This means that Highland Falls is far more like Brigadoon than Shanghai. Its small houses do not face the threat of imminent teardown, and a village Walmart is out of the question. Whether that is a blessing or a curse depends on who you are.

“A lot of people will come and view the homes here, love the village, but they want new construction,” said Bobbie Fallon, the owner of Bobbie Fallon Carousel of Homes, a real estate agency in Highland Falls. “They want four bedrooms and three and a half baths. They may not like to have to commute to Woodbury Commons and down to Rockland County to the big stores and restaurants.”

Certainly there have been changes,” said Mary Jane Pitt, editor of the News of the Highlands, a community newspaper in print since 1891. “A lot more Spanish-speaking people are here now. I feel they’ve been accepted and acclimated pretty easily.” (Recent census figures put the Hispanic or Latino population at 13.9 percent.)

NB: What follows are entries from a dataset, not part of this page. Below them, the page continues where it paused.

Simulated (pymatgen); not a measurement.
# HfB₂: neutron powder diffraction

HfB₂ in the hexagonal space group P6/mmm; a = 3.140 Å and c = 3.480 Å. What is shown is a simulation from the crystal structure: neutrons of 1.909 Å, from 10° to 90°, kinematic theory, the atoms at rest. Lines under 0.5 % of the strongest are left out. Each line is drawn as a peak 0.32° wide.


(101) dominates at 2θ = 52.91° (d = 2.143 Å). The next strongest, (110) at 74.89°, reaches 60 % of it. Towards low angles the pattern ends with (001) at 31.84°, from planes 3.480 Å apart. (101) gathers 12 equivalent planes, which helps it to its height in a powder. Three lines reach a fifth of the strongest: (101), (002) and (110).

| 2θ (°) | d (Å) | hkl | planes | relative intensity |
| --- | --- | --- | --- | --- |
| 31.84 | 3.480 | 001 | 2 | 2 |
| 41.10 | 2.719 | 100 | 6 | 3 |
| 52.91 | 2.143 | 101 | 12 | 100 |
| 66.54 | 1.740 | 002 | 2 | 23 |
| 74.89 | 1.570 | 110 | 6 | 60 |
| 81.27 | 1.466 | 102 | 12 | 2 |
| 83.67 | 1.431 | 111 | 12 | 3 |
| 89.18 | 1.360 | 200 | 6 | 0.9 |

“Single-family homes are turning into more apartments and two-family homes,” she added. “Businesses have opened and businesses have closed.”

And yet, Pitt said, a 1975 West Point graduate returning for his reunion would easily recognize the village.

“Highland Falls is never going to be a bustling place,” she said. “I don’t even think in its heyday it was a bustling place.”

— What You Will Find

Highland Falls, along with West Point and the hamlet of Fort Montgomery, is in the town of Highlands. Its half-mile-long Main Street is lined with charming buildings like the 1890s Italianate Village Hall, a former bank building that also houses the police department and historical society. The public library across the street is newer (2001) but no less inviting, with its covered front porch. It offers lectures, story readings, mah-jongg games and musical performances.

Also on Main Street: a clutch of historic churches, two barbershops, an ice-cream parlor, an Irish bar, a Mexican restaurant, a Chinese restaurant, a hardware store, a consignment shop, a McDonald’s and the 62-year-old Park Restaurant. Childs said that his mother waitressed there in her youth and recalled chasing out freshman West Point cadets who had broken regulations by sneaking off “post” and were identifiable by their shoes.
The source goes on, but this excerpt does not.